Val Ease Central Railroad by Jeffrey MacHan
1999 NMRA National Train Show, St. Paul, MN
Warning: the following is biased personal opinion of the basest nature and may not come even remotely close to reality as perceived by those unfortunate enough to be mentioned here within ;-)
NTS Report, Day 1...
- NTS Report, Day 1...
- NTS Report, Day 2...
- NTS Report, Day 3...
- NTS Report, Day 4...
- NTS Report, Conclusion
Four days and 4000 km after departing Vancouver, BC, the Val Ease Central Railroad roadshow arrived in Saint Paul, MN at 7:15 pm on Thursday, July 23rd. Stepping out of the car and into the 99 degrees, 95% humidity was like sinking into a bath of molasses. Fortunately the Miami, er, Saint Paul convention center was air-conditioned. We had timed our arrival to set-up early before the official opening the following morning at 10 am.

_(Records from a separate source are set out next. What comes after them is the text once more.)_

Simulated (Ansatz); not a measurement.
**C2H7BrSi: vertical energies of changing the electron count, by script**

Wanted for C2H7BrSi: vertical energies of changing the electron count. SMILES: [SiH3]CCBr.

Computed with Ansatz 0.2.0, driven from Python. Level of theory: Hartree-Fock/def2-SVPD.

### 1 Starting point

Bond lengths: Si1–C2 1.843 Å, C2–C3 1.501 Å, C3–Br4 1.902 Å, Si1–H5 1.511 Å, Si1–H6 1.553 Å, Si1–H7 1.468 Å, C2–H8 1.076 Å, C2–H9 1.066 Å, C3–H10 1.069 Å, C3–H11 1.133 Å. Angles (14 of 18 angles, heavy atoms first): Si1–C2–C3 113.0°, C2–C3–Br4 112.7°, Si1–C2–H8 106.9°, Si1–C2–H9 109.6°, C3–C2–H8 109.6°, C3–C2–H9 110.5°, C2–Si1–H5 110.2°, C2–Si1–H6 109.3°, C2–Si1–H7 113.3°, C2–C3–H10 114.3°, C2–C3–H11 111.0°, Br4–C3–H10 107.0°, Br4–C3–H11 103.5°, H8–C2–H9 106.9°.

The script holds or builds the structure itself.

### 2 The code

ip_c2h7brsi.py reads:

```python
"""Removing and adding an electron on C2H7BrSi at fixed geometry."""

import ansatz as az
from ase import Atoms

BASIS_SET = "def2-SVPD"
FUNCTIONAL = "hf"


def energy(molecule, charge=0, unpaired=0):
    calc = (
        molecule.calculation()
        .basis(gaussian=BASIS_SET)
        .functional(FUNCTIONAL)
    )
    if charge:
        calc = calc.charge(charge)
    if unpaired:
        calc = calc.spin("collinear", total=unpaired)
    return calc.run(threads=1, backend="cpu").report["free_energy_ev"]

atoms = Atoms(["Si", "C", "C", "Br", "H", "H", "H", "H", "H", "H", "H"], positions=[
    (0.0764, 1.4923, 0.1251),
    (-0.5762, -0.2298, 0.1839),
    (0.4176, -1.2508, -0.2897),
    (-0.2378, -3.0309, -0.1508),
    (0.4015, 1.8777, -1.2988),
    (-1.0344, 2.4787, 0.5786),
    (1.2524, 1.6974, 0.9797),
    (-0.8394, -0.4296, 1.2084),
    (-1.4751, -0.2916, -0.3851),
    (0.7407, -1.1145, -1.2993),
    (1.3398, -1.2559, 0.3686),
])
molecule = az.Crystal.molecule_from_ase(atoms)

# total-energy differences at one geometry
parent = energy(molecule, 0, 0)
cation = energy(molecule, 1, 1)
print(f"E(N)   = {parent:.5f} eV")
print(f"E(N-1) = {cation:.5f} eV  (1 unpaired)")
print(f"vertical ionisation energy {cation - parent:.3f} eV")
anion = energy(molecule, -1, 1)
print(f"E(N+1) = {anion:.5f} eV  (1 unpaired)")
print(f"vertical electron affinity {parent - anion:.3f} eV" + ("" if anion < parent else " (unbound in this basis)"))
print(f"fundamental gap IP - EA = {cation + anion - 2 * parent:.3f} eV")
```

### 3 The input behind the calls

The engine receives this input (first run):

Despite the heat, we were warmly greeted at the exhibitor registration desk by Ms. Dottie Finch, wearing a green NTS shirt and a friendly smile. She provided me and my crew with our NTS badges.
from Winnipeg, Manitoba had come to provide severe heckling, to create general havoc and to embarrass the family name in front of complete strangers. In order to help the police make identification easier of our gang, we all wore custom embroidered Val Ease Central T-shirts in slate blue - from L to R: yours truly, my wife - Marthe, my mother - Joan, my nephew - Lee, my sister - June, and my father - Ray. Our Lhassa Apso, Titi, was stashed under the table in order to nip toddler's kneecaps and curious adults ankles.
With our suitcases in hand we set off on our quest for space #894 (Yes, I had been moved for a third time!) which was somewhere in the far reaches of Wilkins Exhibit Hall. Fortunately for my crew, I had invested in a heavy duty luggage dolly which took care of my two VEC suitcases and the emergency supplies box.
We eventually made it to a likely spot and began to arrange the tables and chairs in preparation for set-up. We were surrounded by vendors on the front and right, modular layouts were to our left and back. The Susquehanna Division layout did not show so our open space grew to a very comfortable size.
Noticing an even better spot in front of me that had a better table and a tubular crowd barrier, I began to wonder if I couldn't change places...I decided to ask the NTS exhibitor coordinator, Mr. Dean Dickerhoof, if I could make the move. He kindly informed me that I had been setting up in the wrong space and that the area that I coveted so unabashedly was reserved for the Val Ease Central Railroad!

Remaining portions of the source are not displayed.